My brother Toby is six years younger than me. As a three-year old lad, he was universally adored by teenage girls at church, wooed and cooed over because his dark eyelashes fluttered like lazy cabana fans and his black hair was licked by cream-fed cows at the center of his hairline in a cool-to-be-square duck-tail. Since I was nine-years old at the time, I was jealous of all the fuss over my kid brothers adorability. But I was his big brother and it was my bound duty to look after him and protect him from the perils of ogling teenage girls.
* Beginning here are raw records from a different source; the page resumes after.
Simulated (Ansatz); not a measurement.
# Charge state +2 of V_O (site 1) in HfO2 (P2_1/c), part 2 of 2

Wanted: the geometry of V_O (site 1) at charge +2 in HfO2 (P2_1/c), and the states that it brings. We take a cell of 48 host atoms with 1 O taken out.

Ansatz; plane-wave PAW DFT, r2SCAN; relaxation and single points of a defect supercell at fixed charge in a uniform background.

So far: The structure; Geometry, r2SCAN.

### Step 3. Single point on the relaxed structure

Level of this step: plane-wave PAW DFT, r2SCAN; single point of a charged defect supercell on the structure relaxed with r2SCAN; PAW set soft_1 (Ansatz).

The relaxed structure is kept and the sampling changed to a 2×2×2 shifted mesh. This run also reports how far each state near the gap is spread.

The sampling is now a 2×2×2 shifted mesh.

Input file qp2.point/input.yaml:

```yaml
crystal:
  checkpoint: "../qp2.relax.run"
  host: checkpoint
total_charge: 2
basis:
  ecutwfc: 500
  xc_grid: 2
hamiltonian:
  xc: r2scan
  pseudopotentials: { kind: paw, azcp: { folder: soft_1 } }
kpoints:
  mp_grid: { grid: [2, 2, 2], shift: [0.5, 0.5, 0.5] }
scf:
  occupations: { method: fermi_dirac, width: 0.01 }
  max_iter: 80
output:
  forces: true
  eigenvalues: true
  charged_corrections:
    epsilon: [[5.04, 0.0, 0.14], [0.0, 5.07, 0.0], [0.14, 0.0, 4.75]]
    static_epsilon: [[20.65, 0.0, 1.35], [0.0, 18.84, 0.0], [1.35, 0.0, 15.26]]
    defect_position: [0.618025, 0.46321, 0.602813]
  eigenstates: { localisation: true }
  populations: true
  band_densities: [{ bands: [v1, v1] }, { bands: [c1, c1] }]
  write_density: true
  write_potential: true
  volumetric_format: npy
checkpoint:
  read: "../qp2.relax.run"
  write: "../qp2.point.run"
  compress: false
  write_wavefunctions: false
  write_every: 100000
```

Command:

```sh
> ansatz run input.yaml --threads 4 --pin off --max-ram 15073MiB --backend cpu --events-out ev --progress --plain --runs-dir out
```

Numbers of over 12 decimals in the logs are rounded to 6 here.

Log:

My sympathetic protection turned to empathetic awareness once we both reached the age of thinning hair. I am nothing if not compassionate and charitable toward those who suffer the same pain that I have endured. It was my idea, to shave his hair, his glory, his cowlick wonder head, so I’ve endured a degree of guilt over my act of desecration. But, now I’ve moved on to other meaningful life issues, paying penance in the midst of entering the black hole of shaving my brothers head, escorting him from masculinity to shame and back again, I recognized my familial duty to lead Toby through the valley of the shadow of male pattern baldness.
I told Toby to “go short”, the mantra of many thinning men, nine years ago, after his barber gave him a version of the comb-over that millions of hair challenged men have resorted to as a solution to thin hair. In my full-haired days, I observed a forty-something gentleman sitting in front of me and a buddy at a college football game. I remember only two things about that Saturday afternoon. Miami crushed Tulsa, and this man displayed the strangest hair part in the history of thin hair management. He thought nobody would notice that his part originated at the back of his neck and circled his head just above the left ear. My friend made jokes about the part originating halfway down his back and I snickered like a grammar school boy sitting on the front row of chapel snorting helium, trying not to laugh. Now my buddy and I have shaved heads and it’s not funny anymore. We’re bald. But we have chosen to embrace our loss not by attempting to part our hair just above the left ear, but rather by wallowing in our minimal coverage, to love and indulge it. We had to jump off the cliff, from the heights of the Samson fraternity of virile male strength and land in the downy soft valley, the sacred brotherhood of those who have surrendered and shaved their domes.
W.H. Auden wrote, “We would rather be ruined than changed.” That first change, the buzz-cutt, is like jumping out of a plane with only an umbrella to break your fall. It’s a step of that requires courage. There is an admission of middle-age, of saying goodbye to your comb, brush and hair dryer.
Freed from the bondage of hair vanity, we are liberated, cleansed, becoming ourselves once again. Very few people understand this. My wife told me when she cut her hair once, I gave her a funny look, and because of that hair trauma, she felt my pain, but I told her no, she could never feel the pain my brother and I share. She would never enter our sacred brotherhood any more than we could enter her sisterhood of childbearing. For a man to lose something so powerful and symbolic is emasculating and difficult for a female to comprehend. We wallow in our pity alone with one another.
As I shaved Toby’s head and reassured him that he was still a man, his wife Debbie and my wife Karen walked into the room. I reassured him that life would be better now, through the muffled snickering of the inconsiderate women now observing and belittling. Through it all, however, I couldn’t bring myself to shave off the front area, the cowlick that had been so cute when my little brother was a baby. So I left it longer and shaved the rest. I stood back and looked. I said, “That’s the first twelve hair cowlick I’ve ever seen!” Then the two women who didn’t know any better fell to the kitchen floor, doubled over in laughter. And I, the one who felt his pain, couldn’t stop laughing. We were laughing uncontrollably, like the time we were sitting behind that guy with the comb over at the football game.
Perhaps though, I’ve found a silver lining. For in becoming less, our baldness gives us more. More of what we came into the world with. Thinly veiled heads, lots of scalp, newborns all over again, like Jesus said, “. . . unless you change and become like little children, you will never enter the Kingdom of Heaven.”
To paraphrase Psalm 131, one of the shortest Psalms:
I do not concern myself with much hair or things too wonderful for me.
But I have stilled and quieted my soul;
Like a weaned child with its mother,
Like a weaned child is my soul within me.